Parashat Noach: Crises and Covenant

[Tal Chermon]

Noach was an easygoing and even-tempered person. A person who becomes angry loses his senses and his soul is replaced with an idolatrous evil spirit. A person who is at peace, however, is blessed, for Hashem dwells in the heart of the tranquil (Sefer Charedim in the name of Midrash Neelam). "Noach [therefore] found favor in G-d's eyes" (Bereshit 6:8). Hashem's pleasure in man brought about a new stage in humanity's development: from individuals, nations now began to develop.

Advances Through Crises
The topic of this Parashah is the splitting of mankind into different nations and tongues. This is a very significant stage in human development. A nation is a new reality in the world. A certain philosopher once broke down the whole of creation into five categories: inanimate objects, vegetation, animals, human beings and nations. This advancement appears to have been unplanned, having resulted from the sin of the "Generation of the Dispersion" (due to the the Tower of Bavel debacle – Bereshit 11:1-9). However, matters which from our human perspective occur by default, are from Hashem's perspective ideal and intentional. We have been taught that progress is achieved through the failures that precede it, as our Sages have even said about the study of Torah: "A man does not achieve a complete understanding of the words of Torah unless he has first made errors in interpreting them" (Gittin 43a). There are many phenomena that only evolve and are only comprehensible because of the blunders and frustrations that preceded them. So it is in this Parashah. The result of the sin of the "Generation of the Dispersion" was that mankind was divided up into nations. The result of Noach's drunkenness was the characterization of these nations' spiritual nature; and the result of the sin of the "Generation of the Deluge" was the Divine covenant that the entire world population would never be destroyed again.

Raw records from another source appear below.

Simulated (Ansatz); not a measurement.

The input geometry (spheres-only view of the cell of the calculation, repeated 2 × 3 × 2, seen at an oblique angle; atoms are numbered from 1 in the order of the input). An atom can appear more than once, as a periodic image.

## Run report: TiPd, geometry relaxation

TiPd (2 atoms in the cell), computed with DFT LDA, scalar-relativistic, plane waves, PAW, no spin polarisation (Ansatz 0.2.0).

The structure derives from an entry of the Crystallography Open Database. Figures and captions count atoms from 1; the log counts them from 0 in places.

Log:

Hashem's Covenant with Man
The Divine covenant is not like a human contract. It is not a conditional agreement made between two parties, based on mutual interests, and for their common good. G-d's covenant is comparable to a law of nature. It is neither cancelled nor changed according to circumstances. It is a Divine creation that is even more lasting and permanent than the laws of nature. After the downfall of the "Generation of the Deluge," Hashem made a promise that never again would all mankind perish. This promise also included man's spiritual survival. Man would never lose the Divine image that he possesses. Some people despair of mankind. On seeing man's vulgar materialism, his sins and misdeeds, they think that the whole of the human species will degenerate back into barbarism. They are mistaken. The Divine covenant is an unbreakable promise that mankind, despite all of its faults and failings, will remain human and will eventually reach its lofty objective. We are fully aware of man's defects and flaws and definitely do not claim that he has already reached perfection. Only the intoxicated see the world as utopia. Our Sages interpreted the verse (Mishlei 23:31), "When he puts his eye to the cup (= concentrates on drinking) he walks on a plain," to mean that the whole world appears to the drunkard as if it is completely flat (Yoma 74b. The philosopher Liebnitz, in a book titled "Theodicee", Liebnitz creates a scenario in which there is no evil in the world. The philosopher Voltaire, on the other hand, wrote a story in which evil clearly exists, but the main character fails to see it. The story highlights the absurdity of such an approach. The theory that there is no evil in the world is in truth very profound, but becomes ludicrous if taken too simplistically. Our Prophets and great Rabbis used a similar literary ruse in their controversy against opposing views: by simplifying the opinions of their opponents to absurdity, they were able to expose the underlying falsehood in these views). While it is true that there are shortcomings and failures in the world, in the final analysis, these very setbacks are what lead to man's elevation. "The flood came and blotted out almost all of existence, however, the root of humanity that remained was spiritually strengthened. The world became firmly based and a covenant promising its perpetual existence was sealed" (Maran Ha-Rav Kook in Orot Ha-Kodesh part 3, p. 66).